What Is the Church? 6

 •  8 min. read  •  grade level: 8
 
There is one more passage, which presents the church in so complete a manner as to its hope and its service, that I will quote it in closing this series of testimonies from the Bible. It is that of Rev. 22: “The Spirit and the bride say, Come. And let him that heareth say, Come. And let him that is athirst come; and whosoever will, let him take the water of life freely.”
In this passage we find the Spirit introduced in a very remarkable manner; somewhat analogous to Rom. 8 Both passages show how far the Holy Ghost is considered, in the word of God, as dwelling upon the earth since the day of Pentecost, and as identifying Himself either with the believer, or with the church. In Romans it is, “He that searcheth the hearts knoweth what is the mind of the Spirit; because,” it is added, “He maketh intercession for the saints according to God.” Now, it is our groanings, that are spoken of there. Here in Revelation, the Spirit and the bride say, Come. The Spirit so takes His place with the bride that the sentiment of the church is that which the Spirit Himself expresses. The Spirit is upon earth, and animates the church; being the true source of its thoughts. The church, animated by these very thoughts, expresses her own affections under the influence of the Holy Spirit. Had it been only an expression of affection, one might have questioned its legitimateness; and that also of the groan of Rom. 8; but since the Holy Spirit connects Himself with it, this desire of a feeble heart has the power and authority of a divine thought.

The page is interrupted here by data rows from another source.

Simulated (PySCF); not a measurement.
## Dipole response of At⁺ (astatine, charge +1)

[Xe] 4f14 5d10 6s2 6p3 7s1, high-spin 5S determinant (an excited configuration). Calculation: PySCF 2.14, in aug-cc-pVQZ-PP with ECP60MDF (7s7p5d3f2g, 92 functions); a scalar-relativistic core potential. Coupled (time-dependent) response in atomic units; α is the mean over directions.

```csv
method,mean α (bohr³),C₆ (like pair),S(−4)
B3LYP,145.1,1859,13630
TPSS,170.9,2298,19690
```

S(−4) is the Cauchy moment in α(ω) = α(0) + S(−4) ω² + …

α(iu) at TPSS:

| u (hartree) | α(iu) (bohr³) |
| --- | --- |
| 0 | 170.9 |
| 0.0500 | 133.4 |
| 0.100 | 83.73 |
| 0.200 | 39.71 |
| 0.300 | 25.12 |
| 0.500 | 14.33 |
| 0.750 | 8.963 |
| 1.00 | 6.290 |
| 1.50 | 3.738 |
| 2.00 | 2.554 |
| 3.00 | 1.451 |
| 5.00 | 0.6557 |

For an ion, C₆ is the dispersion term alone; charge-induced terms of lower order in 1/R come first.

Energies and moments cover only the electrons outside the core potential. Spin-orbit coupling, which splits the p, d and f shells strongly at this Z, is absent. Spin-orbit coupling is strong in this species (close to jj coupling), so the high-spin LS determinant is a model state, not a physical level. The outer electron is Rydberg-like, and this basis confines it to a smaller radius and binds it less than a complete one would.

This then is what characterizes the church, in her desires and in her hope. She desires that her Bridegroom should come. It is not a question about prophecy. It is Christ, the communicator of the prophecy, who presents Himself: “I am the bright and morning star.” The church knows Him. She will be with Him, before the great day of His manifestation comes—she will appear with Him in glory. But when He is thus presented in His person, it awakens the earnest desire of the bride that He should come. But there is also a testimony to be borne. It is what follows. She calls upon those who hear, but who have not understood their privilege of being of the bride, to join this cry, and to say, Come. In the meantime, she already possesses the river of living water, and, turning towards those who are athirst she invites them to come and make a free use of it. How beautiful a position for the church —for our hearts! The first affection of her heart is towards her Head—her Bridegroom, who is to come like the morning star to receive her to Himself in heaven, before He is manifested to the world. Then she desires all believers to share this desire, and to reinforce her cry that He may come. In the meantime she is the vessel and herald of grace, according to the heart of Him who has shown grace to her.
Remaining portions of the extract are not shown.